He was great with families. They liked him and he liked them. He took great care of them and they said wonderful things about the care they got. But right from the start there were challenges with the schedule. He was always very concerned about his days off and vacation and being on call, etc…. (really, it was his wife that had the challenges) We have a good schedule here with 5 people on the “On Call” rotation. Two weekends off out of five (and those are 3 day weekends to boot). A separate transfer crew that handles 85% of our death calls. All a far cry from every other night, every other weekend and middle of the night death calls like lots of folks in funeral service.
He was slowly turning into what I call a Fred Flintstone employee. You know the opening of the Flintstones cartoon show where Fred’s working at the quarry on the dinosaur and they pull on the bird’s tail to Squawk the quitting time whistle. Then Fred slides down the dinosaur tail shouting Yabba Dabba Do. A Fred Flintstone employee is someone who’s more concerned about when it’s time to go home than making sure the job is done and helping out his fellow workers. There are a whole lot of people in the world that look at work like that. That’s why we have TGIF and Hump Day and songs like “Everybody’s Working for the Week-End”.
Well there’s no TGIF in funeral service. I often joke to people that I’ve been trying to get people to die only Monday through Friday, 9 to 5 but the world doesn’t want to cooperate. In funeral service Saturday has always been just a regular workday. And my father always told me that his dad told him that “a day off is a privilege, not a rite”. That type of mind frame doesn’t work with some folks and the other “Fred Flintstones” that have worked at the funeral home over the years never last very long.

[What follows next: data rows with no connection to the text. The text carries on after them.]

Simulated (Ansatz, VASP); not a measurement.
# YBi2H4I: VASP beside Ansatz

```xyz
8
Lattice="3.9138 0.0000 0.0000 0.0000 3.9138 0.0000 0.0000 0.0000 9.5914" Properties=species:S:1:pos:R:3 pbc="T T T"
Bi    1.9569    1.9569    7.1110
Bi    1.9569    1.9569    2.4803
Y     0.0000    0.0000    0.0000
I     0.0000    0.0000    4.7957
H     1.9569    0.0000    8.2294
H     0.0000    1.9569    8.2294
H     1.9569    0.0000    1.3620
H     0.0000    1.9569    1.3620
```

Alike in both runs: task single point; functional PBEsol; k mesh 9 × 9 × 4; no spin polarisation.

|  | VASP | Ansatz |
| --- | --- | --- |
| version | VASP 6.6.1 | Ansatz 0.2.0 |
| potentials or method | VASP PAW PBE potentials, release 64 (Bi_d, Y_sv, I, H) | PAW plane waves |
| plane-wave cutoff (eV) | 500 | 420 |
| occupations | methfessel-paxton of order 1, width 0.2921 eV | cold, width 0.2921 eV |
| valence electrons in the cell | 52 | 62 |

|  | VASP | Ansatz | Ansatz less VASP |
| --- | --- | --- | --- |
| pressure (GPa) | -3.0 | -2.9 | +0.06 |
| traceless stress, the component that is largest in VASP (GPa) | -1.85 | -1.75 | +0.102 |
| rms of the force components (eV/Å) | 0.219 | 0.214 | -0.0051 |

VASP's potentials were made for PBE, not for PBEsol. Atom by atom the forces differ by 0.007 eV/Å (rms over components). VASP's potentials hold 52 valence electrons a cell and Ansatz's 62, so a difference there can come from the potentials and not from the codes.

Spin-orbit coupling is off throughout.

You see, being in funeral service is not a job, it’s part of who we are. It’s part of our internal make-up. We understand that we are here to take care of people when they need to be taken care of. And that doesn’t always happen on a schedule. It happens on weekends and holidays and after five o’clock. And we typically don’t try to adjust the schedule to fit our lives; instead we adjust our lives to fit the schedule.
That’s not to say that we don’t all need time off and vacations and family time and a life away from work. We do. But people (and their families) that really understand and love being in funeral service know that sometimes the schedule has to be flexible. We know that in the end, the relatively small time away from our family and friends will be more than compensated for.
So it was disappointing that my former employee’s family couldn’t see that. In the short 18 months that he was here he made a difference in hundreds of peoples lives. It’s sad to think about the thousands of other lives he could have made a difference in.
When he gave me his two week notice he was sure to time it so he was done working just before the Christmas weekend, which he was scheduled to work. So I’ll cover that shift. And my family will understand if I need to take an hour or two out of the day to take care of somebody that needs my help. Because being in funeral service is not a job. It’s part of who I am.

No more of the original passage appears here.